Retailers, Rejoice: US Shoppers Will Spend $1.1 Trillion This Holiday Season

Retailers have good reason to feel festive this year.

According to Deloitte’s annual holiday shopping forecast, released Wednesday, shoppers are poised to spend big this coming season. The consulting firm expects U.S. retail sales to rise between 5 and 5.6 percent, potentially topping $1.1 trillion between November and January.

With consumer confidence high and unemployment low — and retailers pulling out all the stops — Americans will likely up their shopping both in stores and online. E-commerce sales, per Deloitte, are expected to rise between 17 and 22 percent for the holiday season, compared with the 16 percent they rose last year. In total, they could reach $128 to $134 billion this year, or around 12 percent of total seasonal spend.

“Consumer sentiment and spending indicators provide a healthy outlook for retailers across channels, with strong expectations for store-based and online retailers,” said Rod Sides, Deloitte’s vice chairman and U.S. retail and distribution sector leader. “We’ve seen retailers continue to advance their approaches to shipping, delivery, in-store experiences and tech-enabled commerce … The leading retailers this holiday season could be the ones who are able to strike the right balance between innovation, experience and value that best engages the consumer and stands out in a busy season.”

Still, it’s too early to consider the predicted windfall a done deal: The firm’s economists warn that a correction in the stock market, political turmoil or the effects of an interest rate hike by the Federal Reserve could all impact spending.

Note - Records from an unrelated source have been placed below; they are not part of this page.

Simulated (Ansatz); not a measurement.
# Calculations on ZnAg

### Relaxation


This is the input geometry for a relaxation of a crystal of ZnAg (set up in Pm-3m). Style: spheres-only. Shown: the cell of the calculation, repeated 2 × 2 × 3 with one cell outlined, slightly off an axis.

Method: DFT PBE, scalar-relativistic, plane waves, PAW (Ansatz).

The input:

Of course, that hasn’t stopped retailers from staffing up to handle the expected deluge of customers: Kohl’s started hiring seasonal employees in June to get ahead of the rush, taking into account the tight labor market and stiff competition from rivals who also are also seeking to hire tens of thousands of workers. Macy’s has touted its incentive plan, which gives part-time workers the opportunity to earn performance-based bonuses, while JCPenney has said it will offer paid time off, paid training and 401(k) benefits to certain eligible seasonal employees.